Re: Questionable description about character sets

public inbox for [email protected]  
help / color / mirror / Atom feed

From: Tatsuo Ishii <[email protected]>
To: [email protected]
Cc: [email protected]
Cc: [email protected]
Cc: [email protected]
Subject: Re: Questionable description about character sets
Date: Fri, 17 Apr 2026 10:28:24 +0900 (JST)
Message-ID: <[email protected]> (raw)
In-Reply-To: <CA+hUKGJLCs7+8sW8ufY8WmiZzRhK+wtMEpe1-tJ6oyy2YEAQQg@mail.gmail.com>
References: <[email protected]>
	<CA+hUKG+HkG-EnYnR_hQzhDCTtdx0Cj-_X-jAzvNkF_=V39jQng@mail.gmail.com>
	<CA+hUKGJLCs7+8sW8ufY8WmiZzRhK+wtMEpe1-tJ6oyy2YEAQQg@mail.gmail.com>

> If we wanted to follow the SQL standard's terminology, I think we'd
> call this the "character repertoire".

Calling it "character repertoire" works for me. Fortunately the
meaning of "character repertoire" in the SQL standard and in other
standard (ISO/IEC 2022 or 10646) looks same.

> In the standard, a "character
> set" is the database object representing a repertoire and an encoding
> of it, or its identifier.

Yes. Unlike ISO/IEC 2022 or 10646, the SQL standard has no clear
distinction between character set (in the sense of ISO/IEC 10646) and
encoding. (To me this is quite confusing.)

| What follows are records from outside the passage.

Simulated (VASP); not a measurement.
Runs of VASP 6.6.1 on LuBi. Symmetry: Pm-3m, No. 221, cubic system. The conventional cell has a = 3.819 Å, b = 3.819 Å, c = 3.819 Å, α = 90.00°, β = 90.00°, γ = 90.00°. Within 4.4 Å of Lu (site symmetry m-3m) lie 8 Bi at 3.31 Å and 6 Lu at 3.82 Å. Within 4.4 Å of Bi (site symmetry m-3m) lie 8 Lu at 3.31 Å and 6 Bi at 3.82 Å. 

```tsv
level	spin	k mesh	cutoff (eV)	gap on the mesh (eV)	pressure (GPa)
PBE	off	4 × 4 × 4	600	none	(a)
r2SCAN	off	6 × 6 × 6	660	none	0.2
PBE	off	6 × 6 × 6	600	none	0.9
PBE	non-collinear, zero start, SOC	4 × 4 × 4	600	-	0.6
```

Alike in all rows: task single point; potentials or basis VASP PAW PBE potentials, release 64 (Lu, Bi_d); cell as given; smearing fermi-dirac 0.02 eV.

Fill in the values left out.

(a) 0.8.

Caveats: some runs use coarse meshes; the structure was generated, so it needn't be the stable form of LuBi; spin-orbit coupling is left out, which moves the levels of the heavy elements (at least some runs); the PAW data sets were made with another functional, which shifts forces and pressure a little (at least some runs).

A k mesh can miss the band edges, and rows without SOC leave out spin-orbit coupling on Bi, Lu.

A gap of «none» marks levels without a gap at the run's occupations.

> But if we put it in the description column,
> we wouldn't have to name it.

Why?

> Researching the standard led me to
> src/backend/catalog/information_schema.sql[1].  It currently reports
> the encoding name as the character set and the repertoire, except
> s/UTF8/UCS/ for the repertoire.  That's the same information as you
> want to document here.  For the character set (in the SQL standard
> sense), the current view definition seems reasonable given that we
> don't support CREATE CHARACTER SET or CHARACTER SET generally,

Why? For example, Shouldn't EUC_JP have JIS X 0201, JIS X 0208 and JIS
X 0212 as its character repertoire?

> and for
> the character repertoire, the s/UTF8/UCS/ translation makes sense, but
> you chose to call it "Unicode".  Shouldn't those agree?

I think "UCS" is not a repertoire, but a coded character set.
"Unicode" or "Unicode repertoire" [1] is more appropreate, I think.

[1] https://www.unicode.org/reports/tr17/tr17-3.html

> If GB18030 were a valid server encoding, it would surely have to
> report UCS, like UTF8, since it is also a "Unicode transformation
> format"[2] (its purpose is to be backwards compatible with legacy
> 2-byte-per-common-Chinese-character formats while also covering all of
> Unicode 100% systematically, ie booting stuff they don't often encode
> into the 3- and 4-byte zone to make room for efficient encoding of
> stuff they do often encode).  So I think that means your new
> documentation should say UCS (or UNICODE) for that one too.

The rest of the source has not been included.